WASHINGTON — A D.C. councilmember is proposing adding African-American history to the curriculum in local high schools.
Kenyan McDuffie is purposing the African-American History and Inclusion Act of 2020.
“You’ve got world history. You got a D.C. history. You've got us government courses like that. This gives them opportunity to take courses, and something that I think will help to explain the cultural and racial relevancy of African-Americans to the United States,” McDuffie said.
McDuffie represents Ward 5. On Tuesday, he’s planning to propose the African American History and Inclusion act of 2020 to the rest of the council.
If passed, it wouldn’t add additional requirements to graduate but would allow students to choose to take African-American history courses and have access to teachers to help them understand the impacts of it.
“I think the more students learn about, you know, diversity about the contributions of African Americans to American history, I think the more rounded they’ll be upon graduation,” McDuffie said.
Dr. Greg Carr, chair of Afro-American studies at Howard University, said he’s previously worked with the City of Philadelphia to implement a similar curriculum, and now he’s working directly with McDuffie.

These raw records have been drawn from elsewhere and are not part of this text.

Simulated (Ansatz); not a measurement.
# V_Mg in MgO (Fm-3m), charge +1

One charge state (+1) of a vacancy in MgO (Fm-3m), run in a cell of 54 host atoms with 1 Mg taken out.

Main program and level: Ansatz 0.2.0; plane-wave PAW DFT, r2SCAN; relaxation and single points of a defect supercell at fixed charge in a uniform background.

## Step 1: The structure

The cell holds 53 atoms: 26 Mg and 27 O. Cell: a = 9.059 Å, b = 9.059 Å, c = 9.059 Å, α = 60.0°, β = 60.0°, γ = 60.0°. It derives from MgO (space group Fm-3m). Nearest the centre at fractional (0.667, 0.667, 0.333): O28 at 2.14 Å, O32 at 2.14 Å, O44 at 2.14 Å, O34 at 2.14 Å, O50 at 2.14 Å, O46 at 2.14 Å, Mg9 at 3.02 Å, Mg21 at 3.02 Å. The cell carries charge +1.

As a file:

“What we hope to see is that students, and not just students to the students, the parents in the community really gain a deeper awareness of the interconnectedness of humanity of the contribution of African people to World History, not only American history, and finally to the sense of the possible going forward,” Carr said.
These kids are just starting out their educational journey. McDuffie hopes by the time they get to high school, things will have changed.
“We have more in common than we have differences,” McDuffie said.
The bill must go through a number of committees before D.C. Council votes.
Seven votes will be needed in order for it to become law.